By on August 19, 2012

Brazil was once VW’s home away from home. Here, it felt loved and welcome. It controlled 50 percent of the market. Time passed. An Italian upstart arrived and eventually robbed it of first place by being more agile. VW meanwhile grew bigger appetites and found a new home in China.  Brazil, the ex-favorite, the dark, mysterious, tropical, big bosomed former love affair relies on the crumbs that fall off the table of the slanted-eye enchantress.

Bertel Schmitt broke the news. He revealed that the Santana, Volkswagen’s engagement present for the Chinese lover, will find its way into homes all over lands south of the Rio Grande. It could eventually vie for the attention of those who live in the better-off portions of the Americas. Why not? Nissan’s Versa has proven that Americans are game. The VW Santana is nothing more than VW’s take on that car. A car that occupies a segment that is growing the world over. The B-segment sized car sold at A-segment sized prices. Right here on TTAC, I’ve covered more than a few of those cars. VW’s Santana will follow the trail blazed by Chevy’s Cobalt, Renault’s Logan, Nissan’s Versa, Peugeot’s 301 and even Fiat’s Grand Siena (another pretender for a place in Americans’ heart), not to mention the Toyota Etios, extensively and expertly covered by our own Bertel Schmitt.

According to reports on Brazilian enthusiast sites and, the car doesn’t quite follow the recipe first conceived by the Franco-Romanian collaboration of Renault-Dacia. Differently from Renault, Nissan, Fiat, Toyota and Chevrolet (which used their all new global small car platforms in a dedicated way to produce really brand-new spanking cars), the VW Santana sits on a time-tested (and by now fully amortized) PQ24 platform. Incontrast to Bertel’s report, Brazilian websites say that this and not the more modern PQ25 will be used. I tried to clear this up at VW Brasil. The nice folks there were not talking. In fact, they denied the car is even coming. Veteran VW do Brasil watchers, however, point out that when Volkswagen in Brazil denies something, it means it’s true. Time will tell then.

Stretching out the PQ24 platform, the new car is bigger than the Polo Sedan and smaller than the Jetta. It measures 4.47 m (14.67 ft.) in length, 1.71 m (5.61 ft.) in width, is 1.47 m (4.82 ft.) tall and, more importantly, has a wheelbase of 2.6 (8.53 ft.) m. In this case, VW closely follows the script written by earlier entrants into this segment. VW has also followed the unofficial class rules and has chosen to provide an uninspired design that helps keep production costs low. Inside, hard plastics and skimpy instrumentation alongside chrome bits that show potential buyers that it’s a cut above the lowly hatchbacks that dominate the base echelons of Third World markets.

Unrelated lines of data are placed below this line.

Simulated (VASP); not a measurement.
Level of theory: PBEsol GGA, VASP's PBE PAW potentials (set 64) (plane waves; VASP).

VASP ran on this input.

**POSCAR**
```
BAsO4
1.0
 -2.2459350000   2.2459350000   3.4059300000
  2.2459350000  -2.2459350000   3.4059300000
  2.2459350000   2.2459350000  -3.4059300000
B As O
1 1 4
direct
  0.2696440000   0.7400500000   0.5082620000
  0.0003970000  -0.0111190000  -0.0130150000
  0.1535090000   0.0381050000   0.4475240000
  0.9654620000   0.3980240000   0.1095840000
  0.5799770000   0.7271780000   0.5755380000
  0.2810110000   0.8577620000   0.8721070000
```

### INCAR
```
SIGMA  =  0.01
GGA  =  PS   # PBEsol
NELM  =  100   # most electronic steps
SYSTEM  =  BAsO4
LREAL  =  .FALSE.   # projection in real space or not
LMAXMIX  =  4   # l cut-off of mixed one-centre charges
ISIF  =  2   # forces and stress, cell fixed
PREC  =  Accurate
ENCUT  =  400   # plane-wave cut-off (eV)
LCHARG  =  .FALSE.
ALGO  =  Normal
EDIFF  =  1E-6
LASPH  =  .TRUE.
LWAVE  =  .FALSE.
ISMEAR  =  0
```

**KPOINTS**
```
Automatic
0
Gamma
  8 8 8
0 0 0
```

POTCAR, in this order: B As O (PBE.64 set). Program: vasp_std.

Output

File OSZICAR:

To be launched at the Guangzhou Salon in China this year, in that country it will sold as of December. The Santana will come with 1.4 and 1.6 engines and a mechanical transmission with 5 gears or an auto with 6. In Brazil, rumors have it that it’ll make use of the locally made 1.6 and the Jurassic 2.0 offered on lowlier Jettas. Gearboxes will be the same mechanical 5-speed, though the 2.0 could come mated to a full 6-speed auto. Automated transmissions should also be available.

Guaranteed to create confusion, the car could either be called Santana or Jetta, depending on the market. In Brazil, VW will go with Santana and sales should start in the second half of 2013. As this car will kill the Polo and be placed below the Mexican-built Jetta, VW reasons that by using this hallowed name, it will be easier to convince Brazilians to part with their money. If you feel that this a cheap shot that only the most obtuse will not see through, I won’t argue.

In short, a car built to a price point. Using proven and cheap mechanicals while offering space for families looking for room or some degree of prestige for those who want to be seen as a step ahead of those in their A-segment hatches and sedans. A sure hit.

[Editor’s note: The news that both the new Chinese Jetta and the new Chinese Santana will be based on Volkswagen’s latest A0 Quer Platform A05, a.k.a. PQ25, and not on the previous gen A04/PQ24 version, was not broken by Bertel Schmitt. Carnewschina had it from Autocar The Brits allegedly test drove the new Jetta and wrote that both the new Chinese Jetta and the new Chinese Santana “are underpinned by a heavily reworked version of the Polo’s PQ25 platform with a more rugged torsion beam rear axle to cope with China’s unique road conditions.

As Marcelo said, time will tell whether British Autocar or Brazilian Bestcar is right. Honest to Buddha, I have no idea what of the story is true, and I know better than to ask Volkswagen what platform a car will be built on when it hasn’t been announced yet. All I know is that China’s Gasgoo wrote two weeks ago:

“Shanghai VW’s new Santana and FAW-VW’s new Jetta, respectively codenamed VW253 and VW253-2, are already in the works. Despite the fact that they are being designed separately, they will both share the PQ25 platform, which is currently used in the VW Polo and Skoda Fabia.”

But then, what does Gasgoo know. They also write  that “the original Santana was the first model Shanghai VW imported from Brazil.” Humbug. The first Shanghai Santanas were built from CKD kits shipped from Germany, soon thereafter, everything was built locally.

PQ24 or PQ25 does not matter anyway. Either would be a vast improvement over the previous platforms that were born when yours truly was a budding copywriter. And that was a long, long time ago.

The current Chinese Santana is based on the old, 1970s style B2 platform, which was basically the same as that of the old Audi 80/4000. The Santana was reworked several times.

The current Chinese Jetta is based on Volkswagen’s likewise antique A2 platform. Think back to the disco age and Golf Mk2, and you are right there.  Generation Why: That was before your parents had sex.

Both Jetta and Santana led the seller lists in China well into the new millennium, giving SAIC and FAW little incentive to spend the money on something new. Most of Shanghai’s taxi fleet is still Santana-based. Beijing’s taxi fleet was an ocean of Jettas, until they were washed-out by a flood of Beijing-built Hyundais.]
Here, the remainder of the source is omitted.